[OSM-talk] Some thoughts against remote mapping

Lester Caine lester at lsces.co.uk
Sun Jun 14 15:24:01 UTC 2015

While OSM is not a politically motivated and controlled project, some of
what has been discussed needs a fuller discussion. It's the poor areas
of the map that need the most help and those of us with the tools to do
so should ...

On 14/06/15 13:18, Johan C wrote:
> I've searched her article for an answer to her question, but can't find
> it. Though there are two clues in her article:
> 1. 'the real target of any development-oriented data effort — actual
> improvements in the lives of the world’s poor and marginalized.'
> 2. '...to solve this problem of invisibility bestowed by poverty.'
> Do we, the westerners, want actual improvements in the lives of the
> world's poor and marginalized, or are it these people themselves who
> want this? And is it true that the poor are invisible (on a map) and
> that they have that problem? Or should it be a westerner telling them
> they have a problem (ah, I didn't know I had that problem) which then
> can be solved by mapping projects engaging locals?

At the current time there is an unending flow of bodies from those poor
and marginalized areas, and so perhaps the ONLY way to curb that flow is
to establish just what resources are available to keep locals in their
locality. Rather than spending millions 'saving them', that money would
be better spent supporting local projects and not lining the pockets of
the empowered few in those areas.

> I can only see one clear reason to help the poor people from a
> westerners view: in case of a disaster, NGO's can help people by
> providing food, clothes, housing. In order to reach them, maps are a
> lifesaver. Luckily OSM has the possibility of remote mapping (Google
> forbids it) using up-to-date satellite imagery which helps these
> lifesaving efforts.

It amazes me that mobile phones seem to be so prevalent in these areas,
so perhaps that resource should be used as an input to provide mapping
data that can't easily be provided by satellite imagery such as the
location of problems on the ground? Although that technology gets better
support than feeding the rest of the population does seem somewhat perverse?

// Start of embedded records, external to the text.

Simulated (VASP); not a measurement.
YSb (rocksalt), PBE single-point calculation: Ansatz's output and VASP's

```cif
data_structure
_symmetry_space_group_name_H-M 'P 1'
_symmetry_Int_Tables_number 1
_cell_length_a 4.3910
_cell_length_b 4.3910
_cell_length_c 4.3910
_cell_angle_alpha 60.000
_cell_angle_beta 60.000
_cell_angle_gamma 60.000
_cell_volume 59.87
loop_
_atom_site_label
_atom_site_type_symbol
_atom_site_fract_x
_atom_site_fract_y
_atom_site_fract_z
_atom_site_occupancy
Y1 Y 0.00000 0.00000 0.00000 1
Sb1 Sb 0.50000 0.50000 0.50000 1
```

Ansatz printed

> Other than disaster mapping, it's fine to me when locals don't want
> their blank map being filled in at all. And if they do want a blank map
> being filled, they can do it themselves by the standard tools. The poor
> can do without mapping projects organized by non-locals. It's enough for
> non-locals to be there when locals ask for support.

And how much of that is ACTUALLY that those who hold power in those
areas simply don't want their populous to have access to that
information? The whole of Africa is a disaster area and that fact needs
to be properly documented and mapped, and it's ONLY a freely accessible
project like OSM that can provide that service?